The Survey says even without these sudden shocks, the region faces a less favourable global environment in 2007. It points to the evident slowing in the United States housing market and softer U.S. consumer demand leading growth to fall to 2.2% from 3.2% last year. The European Union is also facing slower growth at 2.4% from 2.7%.
At the same time, for most UNESCAP countries inflation will remain contained at just 3.8%, despite further easing in oil subsidies in some developing countries and a tightening in labour and land markets in East and North-East Asian economies.
The Survey warns the biggest challenge for Asia Pacific economies lies in managing volatile exchange rates. Major currencies in the region are expected to continue to appreciate. The imbalances in the United States and capital flows into the region are the main drivers.
"It will be increasingly difficult for monetary authorities to pursue an independent monetary policy in response to shocks, as was the case in 2006, to thwart speculative short term flows," the Survey says.
Interventions by authorities to keep currencies down have led to inflated asset values in the region. Stock markets and housing prices have significantly risen in the past year.

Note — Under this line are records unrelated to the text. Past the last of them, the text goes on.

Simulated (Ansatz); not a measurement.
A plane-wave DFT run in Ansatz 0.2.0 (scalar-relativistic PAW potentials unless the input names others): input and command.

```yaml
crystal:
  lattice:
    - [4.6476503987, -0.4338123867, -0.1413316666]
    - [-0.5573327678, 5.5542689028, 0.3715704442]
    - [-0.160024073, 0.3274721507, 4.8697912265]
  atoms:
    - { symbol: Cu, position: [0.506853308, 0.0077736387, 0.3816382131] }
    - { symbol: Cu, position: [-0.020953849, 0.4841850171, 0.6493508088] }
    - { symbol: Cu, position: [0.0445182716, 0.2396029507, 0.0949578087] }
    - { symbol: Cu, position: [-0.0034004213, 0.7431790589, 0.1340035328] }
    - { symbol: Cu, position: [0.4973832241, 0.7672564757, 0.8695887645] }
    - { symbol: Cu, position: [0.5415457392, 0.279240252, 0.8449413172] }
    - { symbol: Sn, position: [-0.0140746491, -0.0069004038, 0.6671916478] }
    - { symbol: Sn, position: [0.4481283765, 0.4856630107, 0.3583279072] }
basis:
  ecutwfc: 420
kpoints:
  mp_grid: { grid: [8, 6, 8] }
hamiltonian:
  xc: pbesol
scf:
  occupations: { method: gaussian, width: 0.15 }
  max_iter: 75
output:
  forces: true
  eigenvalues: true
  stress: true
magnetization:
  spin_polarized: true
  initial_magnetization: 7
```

The Survey recommends greater exchange rate flexibility as the "one sustainable solution." Such move should take away the "one-way bet" that often leads to more capital flows. "Markets quickly realize that the currency could move in either direction."
In other areas, the global electronics sector, a vital contributor to Asia-Pacific's growth, faces a "moderate decline" in demand, together with signs of an easing in commodity prices, including oil that will prove a mixed blessing.
The economies of several oil exporting countries in the Asia Pacific have benefited from higher global petroleum prices, especially in Central Asia and the Russian Federation. But an easing in oil prices over the second half of 2006 eased inflationary pressures and the burden for oil importing countries.
The Survey says that "as the international economic environment weakens, momentum in the region is expected to come from China, India and Japan." It says "considerable opportunities" are set to arise as the three economies account for over 60% of the gross domestic product (GDP) of the Asia Pacific region and close to 45% of imports.
China, while forecast to experience slower growth of 9.9% this year from 10.7% in 2006, will still see exports and investment as the main driving forces. UNESCAP expects the yuan to strengthen, a tighter domestic policy to slow investment and weaker demand from the electronics sector.
In India, the Survey expects the central bank to "nudge interest rates" up over the year but with growth still strong at 9.0% in 2007 led by services and accelerating industrial production, raising fears of "overheating" leading to higher domestic prices.
For Japan, a slowing United States economy is forecast to lead growth to under 2.0% from 2.6% in 2006.
But UNESCAP is predicting a rebound in economic growth for South East Asian economies, buoyed by domestic demand and in particular investment.
Lower interest rates in Indonesia and a pro-business regulatory climate are set to boost investment. Malaysia's economy is boosted by strong electronics exports and increased development spending under the national latest five year economic plan.
In the Philippines, energy reforms have strengthened the investment climate. But political uncertainties in Thailand have raised the "downside risks" although growth is forecast at 4.7%.
In North and Central Asia, growth is projected to slightly ease to 7.1%. The Russian Federation is projected to grow at a robust 6.4% in 2007, and benefit from strong export earnings and healthy domestic demand.
Political instability could act as a significant drag on growth over the medium term in several countries in the Asia-Pacific region such as Fiji and Sri Lanka. According to 2007 Survey, geopolitical tensions are also weakening investor and consumer confidence in the Islamic Republic of Iran and on the Korean Peninsula.
As the region's oldest and most comprehensive annual review of economic and social developments, UNESCAP's Economic and Social Survey of Asia and the Pacific provides the only independent source of analysis covering all countries in this vast and diverse region, and considers both the social and economic spheres of development. The 2007 Survey, entitled "Surging Ahead in Uncertain Times," looks at the most critical issues, challenges and risks our region faces in the months ahead.
Headquartered in Bangkok, Thailand, UNESCAP is the largest of the UN's five Regional Commissions in terms of membership, population served and area covered. The only inter-governmental forum covering the entire Asia-Pacific region, it aims to promote economic and social progress.